I want to evaluate the following integral and obtain the result as a function of n and m, the latter is absolutely crucial to me :
$$g(n,x) = \sqrt{\frac{2}{(n+2)^2 - 1}} \Big\{ (n+2) \cos[(n+2) \pi x] - \cot(\pi x) \sin[ (n+2) \pi x] \Big\}$$
and
$$x_{nm}(n,m) = \int_0^1 \ g(n,t)\ t\ g(m,t)\, \operatorname dt$$
Naively, integrating this results in a non-converging integral (using Mathematica). So, I sought for an indefinite integral which I can then use with Fundamental Theorem of Calculus to get my result as $x_{nm} \equiv x_{nm}(n,m)$.

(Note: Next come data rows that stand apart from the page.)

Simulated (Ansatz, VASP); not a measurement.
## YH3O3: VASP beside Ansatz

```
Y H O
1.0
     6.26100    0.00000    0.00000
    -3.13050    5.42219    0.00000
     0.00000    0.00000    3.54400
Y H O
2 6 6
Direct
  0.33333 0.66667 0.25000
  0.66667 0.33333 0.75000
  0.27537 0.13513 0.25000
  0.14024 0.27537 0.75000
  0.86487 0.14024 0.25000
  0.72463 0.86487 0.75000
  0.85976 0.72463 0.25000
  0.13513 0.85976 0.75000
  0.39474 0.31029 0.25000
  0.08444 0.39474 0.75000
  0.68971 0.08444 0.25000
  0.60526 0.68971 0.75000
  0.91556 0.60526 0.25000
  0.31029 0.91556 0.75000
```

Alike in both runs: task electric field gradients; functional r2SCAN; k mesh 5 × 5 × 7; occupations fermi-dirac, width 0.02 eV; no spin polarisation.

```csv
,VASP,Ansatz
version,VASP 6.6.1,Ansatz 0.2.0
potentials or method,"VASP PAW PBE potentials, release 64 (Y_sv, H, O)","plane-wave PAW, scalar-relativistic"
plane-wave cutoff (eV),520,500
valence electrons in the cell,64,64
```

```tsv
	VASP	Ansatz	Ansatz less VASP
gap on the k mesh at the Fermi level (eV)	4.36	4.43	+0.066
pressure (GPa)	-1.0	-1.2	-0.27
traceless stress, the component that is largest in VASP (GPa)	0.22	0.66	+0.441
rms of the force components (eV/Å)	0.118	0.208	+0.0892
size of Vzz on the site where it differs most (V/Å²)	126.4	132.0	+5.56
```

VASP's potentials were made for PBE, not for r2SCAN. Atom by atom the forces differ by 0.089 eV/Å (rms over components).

The indefinite integral that I obtain using Mathematica is discontinuous which means that I cannot use the Fundamental Theorem of Calculus on it. It is giving incorrect result (which I verified separately) in two cases :
- $m=n$ (should be non-zero finite number but getting $\infty$)
- $|m-n|$ = even (should be 0 but getting $\infty$)
Can anyone please suggest me a way forward so that I can get $x_{nm}$ as a function of $n,m$? I would be happy with any kind of solution.
My question regarding the same problem on Mathematica.SE is here.
Proceeding as in comments : $$ I_1 = \int_{0}^{1} dx\ \underbrace{x}_\text{A}\ \underbrace{\cos[(n+2)\pi x] \cos[(m+2)\pi x]}_\text{B} = x \left[ \int dx\ B \Bigg| ^{1}_{0} \right] - \int_{0}^{1} dx\ \int dx\ B $$ with $$ \int dx\ B = \frac{\frac{\sin(\pi x (m-n))}{m-n} + \frac{\sin(\pi x (m+n+4))}{m+n+4}}{2 \pi} $$ and so on. I believe I can do it now, shouldn't have been stuck on solving by Mathematica!